Project

General

Profile

Feature #13873

Optimize Dir.glob with FNM_EXTGLOB

Added by naruse (Yui NARUSE) 18 days ago. Updated 12 days ago.

Status:
Open
Priority:
Normal
Assignee:
-
Target version:
-
[ruby-core:82660]

Description

Rails often queries Dir.glob with complex pattern.

On accessing Rails site, it calls glob as follows on querying templates.
Note that Dir[] insists File::FNM_EXTGLOB.

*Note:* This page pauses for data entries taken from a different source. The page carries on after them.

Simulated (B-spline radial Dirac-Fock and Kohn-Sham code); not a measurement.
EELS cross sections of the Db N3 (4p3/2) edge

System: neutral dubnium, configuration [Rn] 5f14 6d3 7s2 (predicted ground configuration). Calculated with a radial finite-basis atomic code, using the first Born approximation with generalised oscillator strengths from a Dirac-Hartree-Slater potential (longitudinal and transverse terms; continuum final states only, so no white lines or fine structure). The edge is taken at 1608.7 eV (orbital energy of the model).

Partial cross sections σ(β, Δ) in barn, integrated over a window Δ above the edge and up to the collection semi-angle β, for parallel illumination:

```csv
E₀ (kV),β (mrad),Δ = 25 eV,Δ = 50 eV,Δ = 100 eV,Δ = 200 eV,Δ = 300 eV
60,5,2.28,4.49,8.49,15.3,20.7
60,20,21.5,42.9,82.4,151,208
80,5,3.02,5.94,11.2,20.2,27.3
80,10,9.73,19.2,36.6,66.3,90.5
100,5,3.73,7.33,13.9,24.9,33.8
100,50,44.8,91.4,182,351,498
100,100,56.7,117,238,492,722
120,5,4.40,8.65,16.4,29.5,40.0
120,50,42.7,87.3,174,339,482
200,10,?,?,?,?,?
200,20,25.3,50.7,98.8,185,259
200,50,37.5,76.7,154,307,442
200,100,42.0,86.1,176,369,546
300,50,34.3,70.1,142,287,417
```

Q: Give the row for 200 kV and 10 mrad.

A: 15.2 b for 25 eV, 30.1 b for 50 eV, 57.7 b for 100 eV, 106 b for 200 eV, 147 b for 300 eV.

      def find_template_paths(query)
        Dir[query].uniq.reject do |filename|
          File.directory?(filename) ||
            # deals with case-insensitive file systems.
            !File.fnmatch(query, filename, File::FNM_EXTGLOB)
        end
      end

https://github.com/rails/rails/blob/6f1c18308ebffc97d51440cdeed7be71de58f26a/actionview/lib/action_view/template/resolver.rb#L247

For example on accessing index page of Post Model (/posts), it calls following glob:
Dir["/home/naruse/foo/app/views/posts/index{.en,}{.html,.text,.js,.css,.ics,.csv,.vcf,.png,.jpeg,.gif,.bmp,.tiff,.svg,.mpeg,.xml,.rss,.atom,.yaml,.multipart_form,.url_encoded_form,.json,.pdf,.zip,.gzip,}{}{.raw,.erb,.html,.builder,.ruby,.coffee,.jbuilder,}"]'

It calls many stat as follows:

% sudo strace ./miniruby58882 -e'Dir["/home/naruse/foo/app/views/posts/index{.en,}{.html,.text,.js,.css,.ics,.csv,.vcf,.png,.jpeg,.gif,.bmp,.tiff,.svg,.mpeg,.xml,.rss,.atom,.yaml,.multipart_form,.url_encoded_form,.json,.pdf,.zip,.gzip,}{}{.raw,.erb,.html,.builder,.ruby,.coffee,.jbuilder,}"]'|&grep newfstatat|wc -l
400

Because current glob implementation handles braces in early stage,
then calls stat for each combination of brace patterns instead of using readdir results.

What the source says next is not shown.